Tom Cochrane has been around a long time. Way before chart hits White Hot and Lunatic Fringe with Red Rider and his breakthrough solo song Life is a Highway, he played in a country-rock band called King Harvest (later shortened to Harvest). Before that, as a Toronto teenager, he absorbed the late 1960s coffeehouse scene.

“I used to play hooky from school so I could be first in line at the Riverboat to see Bruce Cockburn,” Cochrane told The Globe and Mail this week.

On Saturday, the 71-year-old rock troubadour and Order of Canada member will be inducted into the Canadian Songwriters Hall of Fame at Toronto’s Massey Hall. Other inductees are Sarah McLachlan, Diane Tell and Blue Rodeo’s Jim Cuddy and Greg Keelor. Cochrane spoke from Kelowna, B.C.

Perhaps it’s not as glitzy as your six Juno Awards or your Canada’s Walk of Fame induction, but I imagine recognition for your songwriting specifically is awfully satisfying.

Not that there’s anything wrong with it, but I’ve never been terribly fond of the label, ‘rocker Tom Cochrane.’ I’ve always considered myself a singer-songwriter in the strong Canadian tradition. As far as these accolades go, this one, along with the Order of Canada, is the most poignant for me.

Do I detect the influence of artists such as Harry Chapin and Murray McLauchlan in your songwriting?

I drew from a lot of inspirations. I remember seeing Murray in coffeehouses, before I cut my teeth doing the same thing. I think if you listen to my first record, 1974′s Hang On to Your Resistance, on Frank Davies’s Daffodil Records, you’ll hear a lot of Murray McLauchlan.

On that debut album you had a modest hit, You’re Driving Me Crazy (Faith Healers). Where did that come from?

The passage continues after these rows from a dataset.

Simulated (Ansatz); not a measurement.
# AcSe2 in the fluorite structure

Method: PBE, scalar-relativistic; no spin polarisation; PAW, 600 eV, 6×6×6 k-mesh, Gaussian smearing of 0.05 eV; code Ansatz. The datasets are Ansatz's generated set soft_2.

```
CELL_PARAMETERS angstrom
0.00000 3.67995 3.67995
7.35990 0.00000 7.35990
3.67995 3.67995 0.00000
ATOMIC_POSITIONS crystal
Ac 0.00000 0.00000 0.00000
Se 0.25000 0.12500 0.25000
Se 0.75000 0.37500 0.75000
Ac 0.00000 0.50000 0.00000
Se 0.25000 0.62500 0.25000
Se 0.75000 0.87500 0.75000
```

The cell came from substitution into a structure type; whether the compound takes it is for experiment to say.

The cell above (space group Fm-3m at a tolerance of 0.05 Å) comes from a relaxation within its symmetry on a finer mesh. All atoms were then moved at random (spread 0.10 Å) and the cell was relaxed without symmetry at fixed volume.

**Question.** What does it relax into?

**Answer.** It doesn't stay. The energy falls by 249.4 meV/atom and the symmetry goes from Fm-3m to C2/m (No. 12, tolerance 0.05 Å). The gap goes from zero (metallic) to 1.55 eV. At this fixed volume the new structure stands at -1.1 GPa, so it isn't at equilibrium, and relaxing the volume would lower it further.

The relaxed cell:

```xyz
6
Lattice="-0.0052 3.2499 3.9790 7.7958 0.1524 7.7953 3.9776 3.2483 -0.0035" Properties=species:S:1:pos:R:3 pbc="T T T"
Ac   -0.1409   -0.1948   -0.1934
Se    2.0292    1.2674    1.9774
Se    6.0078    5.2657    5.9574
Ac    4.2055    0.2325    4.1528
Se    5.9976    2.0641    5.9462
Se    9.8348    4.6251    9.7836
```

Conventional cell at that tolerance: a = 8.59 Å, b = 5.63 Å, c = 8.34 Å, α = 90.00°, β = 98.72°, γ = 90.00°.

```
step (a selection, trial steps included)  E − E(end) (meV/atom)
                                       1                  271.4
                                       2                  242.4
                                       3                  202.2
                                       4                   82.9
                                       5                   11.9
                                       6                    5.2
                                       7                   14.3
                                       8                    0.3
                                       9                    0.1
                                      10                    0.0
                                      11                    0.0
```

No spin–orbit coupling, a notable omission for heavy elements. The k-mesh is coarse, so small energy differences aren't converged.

It was pretty topical, not directly taking a shot at organized religion but indirectly talking about phonies in that area. That album had a lot of topical stuff. I think when Bob Dylan came along, a lot of writers, including Murray and Harry Chapin, who you mentioned, and Bruce Cockburn, who was a huge impact on me, were deeply influenced. I carried that with me.

If you’re not comfortable with the title ‘rocker Tom Cochrane,’ how about rock troubadour?

That’s it. Quite a bit during my shows, I’ll do two or three acoustic songs. I’ve always felt that with a good song, you should be able to play it on the piano or an acoustic guitar, and that it should stand up. You wouldn’t think Lunatic Fringe would stand up that way, but if you go back and listen to it on my acoustic album Songs of a Circling Spirit, it’s pretty profound.

Bruce Springsteen’s unplugged version of Born in the U.S.A. is a great example of what you’re talking about.

He’s amazing – he walks the walk. I had the pleasure of opening for him, and he’s exactly the way you’d hope he’d be. He came off the stage soaking wet, laughing like Santa Claus. I learned from him that you could be a certain type of troubadour, mixing Dylan with James Brown. He taught a lot of us how to give 150 per cent and how to get out there and perform, and that you didn’t have to stand still behind a microphone to deliver some pretty profound messages with songs.

Any stories about opening for him?

Yeah. At Magnetic Hill in Moncton, in 2012, our keyboard tech told me that Springsteen was back stage like a big kid, saying ‘You guys, you gotta hear this, it’s the guy who wrote Lunatic Fringe!’

He would have known Lunatic Fringe as a song by Red Rider, the band you were a member of when it came out in 1981. Why did you later call the band Tom Cochrane and Red Rider?

The criticism was that the songs as Red Rider were faceless. They need a songwriter attached to them. Red Rider was a means to an end for me. As a band, we weren’t tightly knit. We weren’t like Rush or the Tragically Hip.

Did you think a heavy rock song like Lunatic Fringe would be a hit?

Management tried to discourage me from the lyrics. I was going through a tortuous time. People were telling me, ‘Cochrane, get on with writing pop songs and making some money.’ I stood by my guns, and it paid off. That song was No. 1 on the album orientated radio chart for eight or nine weeks. I’m proud of that.

Given this induction into the Canadian Songwriters Hall of Fame, do you have any advice for aspiring songwriters?

Don’t chase hits. It works for some people, and I’m not criticizing those people. But I think you have to write from your heart. Sometimes people will tell you something’s wrong. That’s when you know you’re onto something.

This interview has been edited and condensed.